Mainstream history relates how human beings hunted their way out of Africa and eventually reached the landmass now called South America about 15,000 years ago. Trading across vast mountain ranges and coastal deserts instigated a requirement to communicate increasingly more complicated ideas over greater distances and for new ways to convey and record information. Long before formal written systems of communication were developed, ancient cultures in the Andes mountains kept track of dominant natural phenomena and weather cycles, important cultural, political and mythological events in a woven symbolic language; a rich artistic communication system, enshrined in textiles and fabrics.
Tupa Inca tunic, created between 1450 and 1540 AD. Wool and cotton. 90.2 x 77.15 cm. Dumbarton Oaks, Washington, D.C. (Public Domain)

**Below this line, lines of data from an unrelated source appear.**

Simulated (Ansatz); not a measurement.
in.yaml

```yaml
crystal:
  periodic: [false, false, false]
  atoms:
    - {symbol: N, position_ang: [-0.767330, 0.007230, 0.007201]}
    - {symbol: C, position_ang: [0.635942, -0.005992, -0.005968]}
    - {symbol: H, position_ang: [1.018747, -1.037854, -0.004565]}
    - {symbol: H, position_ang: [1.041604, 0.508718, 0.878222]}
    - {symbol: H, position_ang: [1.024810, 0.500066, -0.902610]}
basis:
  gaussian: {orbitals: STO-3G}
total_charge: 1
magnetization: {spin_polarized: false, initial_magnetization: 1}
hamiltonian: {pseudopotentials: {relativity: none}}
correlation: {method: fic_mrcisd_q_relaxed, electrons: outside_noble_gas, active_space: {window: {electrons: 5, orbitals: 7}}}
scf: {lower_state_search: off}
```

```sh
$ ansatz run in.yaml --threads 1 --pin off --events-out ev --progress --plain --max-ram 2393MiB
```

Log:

The Ancient Origins of Weaving
Knitting ancient hunting communities together, cordage production specialists braided, lashed, spliced, threaded, bound and tied together essential survival tools, but the first indications of ‘weaving’, according to an archaeological report on Donsmaps.com: “were found in indistinct textile impressions in clay and burned remnants of cloth at the Upper Palaeolithic Dolní Věstonice site dating to 27,000 years ago.” The oldest known woven textiles and cordage ever found in the Americas were detailed in scholar Kevin Stacey’s 2013 research paper titled Carbon dating identifies South America's oldest textiles as having been: “discovered in Guitarrero Cave, Peru, made from plant fibers dating to between 10,100 and 9,080 BC.”
Archaeologists excavating in the arid coastal deserts of Peru found: “preserved dyed textiles and mummified human skeletons stuffed with plant fibers and wrapped in ropes and canes in the Chilean Chinchoros region dating to 5000 BC.” From this time weaving progressed from using traditional plant fibers to making yarns with the wool of alpacas and llamas.
The high-altitude mountain tops and lagoons of Chile were highly-spiritualized and worshiped with deposits of ‘textile clad’ sacrificial mummies around 7000 years ago. (Public Domain).
Among the most advanced weaving cultures to emerge in ancient South America were the Chavin, Paracas, Wari and Inca peoples: Chavín culture emerged around the late Initial Period (circa 900 - 500 BC) and surviving textiles found in looted burials have brown dyes painted on panels of cloth. Rebecca Stones’ 2002 book Art of the Andes: from Chavín to Inca explains that: “the Chavín culture may have demonstrated the first extensive production of textiles for ritualistic and symbolic purposes; textiles from the remains of Karwa are featured as ritual cult center objects depicting explicitly feminine deities.”
The llama was the main animal bred by Chavín people who used its wool to make yarns for weaving. (Public Domain).